We were created inherently good, yet born with sin. So is it even avoidable to face sexual activity and teen pregnancy?

I think humans intend well with everything. I think there are astringent socio and psychological issues involved in each situation and that we must be incredibly cautious when daring to judge on something that is not concrete but fluid in social context and realities. I believe that we all sin and do things we know aren't the best choices and some people end up with harder consequences as a result. I'd rather my teenage daughter (which I don't have by the way - just hypothetical) come to me with a pregnancy issue and wanting to keep the baby, than coming to me with HIV, wanting an abortion, other STD's, rape. At least I could have the peace that it was consensual and that babies are blessings irregardless the box they come in. I would be better equipped to deal with that than the other. Though I would find a way to work with the other, I would have more natural resources for the first.

I don't wish young sexual drama on anyone and I wish we could make our young people understand that...but did we listen at their age? So how do you confront this?


summernicole said...

I have to admit that I was proud of Bristol for admitting that abstinence was realistic. I think as Christians we often times forget about being human and the hormones that come along with that. Yes, in an ideal world being abstinent until marriage would be realistic but in today’s world it’s not something that everyone can obtain. We also have to realize that not everyone in the world believes in the same faith or holds the same morals or values of the Christian faith; we’re all brought up differently. We cannot nor should we expect every person in this world to adhere to what we believe is right, it’s not a reality. Instead, we need to look at the world in a realistic view and realize what the current situation of today’s society is. Though I know teen pregnancy is not just something of our generation, it has happened as far back as we can trace, it’s only recently that families are more excepting of their daughters/son’s circumstance, it wasn’t that long ago that unwed pregnant mothers were sent away from their homes and families swept it under the carpet and kept it quiet. I am proud that we have at least advanced to a society that is more accepting of difficult situations. Let’s face it, being a pregnant teenager has got to be the scariest thing one has ever experienced, if anything, they need all the support they can get.

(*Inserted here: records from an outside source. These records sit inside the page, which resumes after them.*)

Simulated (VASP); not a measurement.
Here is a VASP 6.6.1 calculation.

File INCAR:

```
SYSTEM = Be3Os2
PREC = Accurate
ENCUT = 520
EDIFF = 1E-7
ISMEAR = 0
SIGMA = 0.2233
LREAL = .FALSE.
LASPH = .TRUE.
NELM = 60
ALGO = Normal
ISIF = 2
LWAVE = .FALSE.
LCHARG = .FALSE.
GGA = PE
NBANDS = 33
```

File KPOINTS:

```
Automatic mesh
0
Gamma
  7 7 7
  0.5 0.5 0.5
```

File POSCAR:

I think schools need to start addressing sex ed in a real world setting. A lot of parents want to keep it out of schools but unfortunately a lot of parents won’t address those topics at home. I know in my family it wasn’t something that was talked about; I think it was the embarrassment factor that kept my parents from speaking about the “sex” topic. A lot of kids are not getting this talk at school nor at home but it’s not something we can simply ignore because hormones happens even to the best of families.

I have long felt that by teaching just abstinence alone is simply ignoring a problem and not solving it. Sure, that would be ideal and I know even with my younger cousins I feel protective and would like them to wait but then I look at my own life and realize I can’t possibly expect them to do something I wasn’t able to do, again, not realistic! I think we need to look at “ideal” and “realistic” as two separate entities. A wish and hope are “ideal” but real life is “realistic” and they are not the same nor should we teach our kids that they are the same.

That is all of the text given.